J. Cent. South Univ. (2018) 25: 1154-1164
DOI: https://doi.org/10.1007/s11771-018-3814-8
N-PD cross-coupling synchronization control based on adjacent coupling error analysis
LIU Yan-jie(刘延杰)1, 2, LIANG Le(梁乐)1, CHU Ting-ting(储婷婷)1, WU Ming-yue(吴明月)2
1. State Key Laboratory of Robotics and System, Harbin Institute of Technology, Harbin 150080, China;
2. HIT-Boshi Research Institute, Harbin Boshi Automation Co., Ltd., Harbin 150078, China
Central South University Press and Springer-Verlag GmbH Germany, part of Springer Nature 2018
Abstract: In order to improve the trajectory tracking precision and reduce the synchronization error of a 6-DOF lightweight robot, nonlinear proportion-deviation (N-PD) cross-coupling synchronization control strategy based on adjacent coupling error analysis is presented. The mathematical models of the robot, including kinematic model, dynamic model and spline trajectory planing, are established and verified. Since it is difficult to describe the real-time contour error of the robot for complex trajectory, the adjacent coupling error is analyzed to solve the problem. Combined with nonlinear control and coupling performance of the robot, N-PD cross-coupling synchronization controller is designed and validated by simulation analysis. A servo control experimental system which mainly consists of laser tracking system, the robot mechanical system and EtherCAT based servo control system is constructed. The synchronization error is significantly decreased and the maximum trajectory error is reduced from 0.33 mm to 0.1 mm. The effectiveness of the control algorithm is validated by the experimental results, thus the control strategy can improve the robot’s trajectory tracking precision significantly.

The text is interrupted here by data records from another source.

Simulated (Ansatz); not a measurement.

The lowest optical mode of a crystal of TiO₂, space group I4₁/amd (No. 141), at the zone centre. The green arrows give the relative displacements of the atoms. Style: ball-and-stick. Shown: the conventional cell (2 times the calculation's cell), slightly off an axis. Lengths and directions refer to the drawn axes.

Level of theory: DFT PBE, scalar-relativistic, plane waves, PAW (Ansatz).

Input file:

Key words: mathematical model of robot; adjacent coupling error; nonlinear PD control; synchronization control; trajectory tracking accuracy
Cite this article as: LIU Yan-jie, LIANG Le, CHU Ting-ting, WU Ming-yue. N-PD cross-coupling synchronization control based on adjacent coupling error analysis [J]. Journal of Central South University, 2018, 25(5): 1154–1164. DOI: https://doi.org/10.1007/s11771-018-3814-8.
1 Introduction
Compared with traditional industrial robots, the lightweight robot system is a type of robot which offers several advantages such as faster system response, lower energy consumption, better maneuverability and transportability, higher load-to-weight ratio and safer operation owing to reduced inertia. The six-DOF lightweight robots mentioned in this paper, with the total weight just 25 kg and the maximum load 4 kg, are widely used in industrial areas, such as arc welding, assembly and cutting fields with high contour tracking accuracy and high repeatability demands. Since these kinds of lightweight robots are multi-input multi-output and strong nonlinear coupling system, and applied in the complex trajectory conditions which need high real-time capability, it is important to improve the control strategy for the purpose of enhancing the robotic trajectory tracking precision rather than just repeating positioning accuracy.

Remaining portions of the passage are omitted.